The Gruesome Story of Hannah Duston, Whose Slaying of Indians Made Her an American Folk "Hero" | History | Smithsonian

Such was the context in which one group, most of whom were likely Abenaki, attacked the town of Haverhill on March 15, 1697—and encountered 40-year-old Hannah Duston at home with her neighbor Mary Neff. The Indians captured the women, along with some of their neighbors, and started on foot toward Canada. Duston had given birth about a week before. The captors are said to have killed her child early in the journey.

The group traveled for about two weeks, and then left Duston and Neff with a Native American family—two men, three women, and seven children—and another English captive, a boy who had been abducted a year and a half earlier from Worcester, Massachusetts. 14-year-old Samuel Leonardson may have been adopted by the family; he certainly had their trust. At Duston’s request, he asked one of the men the proper way to kill someone with a tomahawk, and was promptly shown how.

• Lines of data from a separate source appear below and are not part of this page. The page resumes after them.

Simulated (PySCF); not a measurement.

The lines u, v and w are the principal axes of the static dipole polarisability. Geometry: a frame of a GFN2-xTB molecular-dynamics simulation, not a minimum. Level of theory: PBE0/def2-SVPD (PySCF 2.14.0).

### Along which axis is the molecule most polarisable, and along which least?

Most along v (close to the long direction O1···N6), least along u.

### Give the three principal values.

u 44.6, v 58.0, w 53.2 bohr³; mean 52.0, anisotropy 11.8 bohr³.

One night when the Indian family was sleeping, Duston, Neff, and Leonardson—who were not guarded or locked up—armed themselves with tomahawks and killed and scalped 10 of the Indians, including six children. They wounded an older woman, who escaped. A small boy managed to run away. Duston and her fellow captives then left in a canoe, taking themselves and the scalps down the Merrimack River to Massachusetts, where they presented them to the General Assembly of Massachusetts and received a reward of 50 pounds.

via www.smithsonianmag.com

Hmm. Sounds like that statue had to come down, by golly. Even if she was a woman. Killing children! OTOH the Native Americans had just killed her child. Bound to make one irritable. Probably best just not to think about it.